Doctor of Philosophy

Program

Astronomy

Supervisor

Peeters, Els

Abstract

Over the past 50 years, prominent mid-infrared (MIR) emission features from 3--20 $\mu$m have been observed ubiquitously in the interstellar medium (ISM) of Galactic and extragalactic sources. These emission features arise from the vibrational relaxation of polycyclic aromatic hydrocarbons (PAHs) after the absorption of a far-ultraviolet (FUV) photon. PAHs are astronomically significant in that they contain up to 15\% of the cosmic carbon inventory and play an important role in the physical and chemical processes of the ISM such as, for example, the gas heating and the ionization balance. Variations in the relative strengths of the major PAH bands can be used to understand their underlying molecular properties and their interaction with the surrounding photodissociation regions (PDR) environment. We employ these variations to characterize the PAH populations in terms of properties such as degree of ionization and sizes and investigate their dependence on the physical conditions such as the FUV radiation field strength, the gas density and the gas temperature for nearby spatially resolved Galactic PDRs. We find both size and charge tend to rise with increasing radiation field strength or proximity to the illuminating source. Correlations between PAH emission features in spatially resolved sources are found to be highly dependent on the PDR morphology (i.e. edge-on versus face-on) and environmental conditions. These results are indicative of significant UV processing driving the photochemical evolution of astronomical PAH populations. We utilize observations of far-infrared (FIR) cooling lines of atoms and the FIR dust continuum emission of a nearby reflection nebula in combination with PDR models to derive maps of the physical conditions. Comparing these derived physical conditions with PAH emission characteristics at a matching spatial resolution and apertures allows us to critically test previous established relationships between PAH emission and these physical conditions. From these results, we show that these relationships also hold at a higher spatial resolution than previously obtained.

Summary for Lay Audience

Peppered throughout the interstellar medium of our Galaxy and other galaxies, young, massive stars are born from the depths of gigantic molecular clouds. These stars give off a large amount of UV light, which carves out ionized cavities around them through the irradiation of the surrounding cloud. The interface between the ionized cavity (or HII region) and the molecular cloud is referred to as a photo-dissociation region (PDR).
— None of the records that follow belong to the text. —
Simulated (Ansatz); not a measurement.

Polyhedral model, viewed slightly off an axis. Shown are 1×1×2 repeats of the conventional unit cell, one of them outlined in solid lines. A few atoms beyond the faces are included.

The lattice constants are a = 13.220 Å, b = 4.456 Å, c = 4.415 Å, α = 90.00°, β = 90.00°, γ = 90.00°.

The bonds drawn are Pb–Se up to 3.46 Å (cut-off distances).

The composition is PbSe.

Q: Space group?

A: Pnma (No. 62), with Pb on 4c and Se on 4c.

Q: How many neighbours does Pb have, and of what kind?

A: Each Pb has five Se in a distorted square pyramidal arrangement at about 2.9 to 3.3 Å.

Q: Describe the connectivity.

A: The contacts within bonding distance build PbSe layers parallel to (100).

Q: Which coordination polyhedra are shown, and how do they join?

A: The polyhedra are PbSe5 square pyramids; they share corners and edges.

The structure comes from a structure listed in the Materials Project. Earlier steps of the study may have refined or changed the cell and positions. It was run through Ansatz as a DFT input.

Within these irradiated PDRs, the physics and chemistry of its gas and dust constituents are driven by the high quantity of incident UV radiation, hence the name. The chemical species native to PDRs range from simple atomic gases to large dust grains of sub-millimeter size. Somewhere in between, we find large quantities of a peculiar group of molecules referred to as polycyclic aromatic hydrocarbons (PAHs). These PAHs are akin to such earthbound species found in soot, auto exhaust, tobacco smoke, charcoal, etc. All of which are notably highly carcinogenic.

We are able to detect emission from different gas and dust species within PDRs using astronomical observations that cover a large range in the electromagnetic spectrum. In particular, at mid-Infrared wavelengths of light, there is a prominent group of broad emission bands that are now widely accepted to result from the vibrational relaxation of PAH species that have previously absorbed a UV photon.

In this thesis, we investigate the dominant PAH emission features within four relatively nearby PDRs including: three reflection nebulae and the famous Orion Nebula. Questions we try to answer include: i) What is the effect of the UV radiation field on PAH molecular properties such as size and ionization state? ii) How do the PAH emission features vary within different types of interstellar environments? iii) Can we use these PAH emission features to quantitatively measure the physical conditions within PDRs?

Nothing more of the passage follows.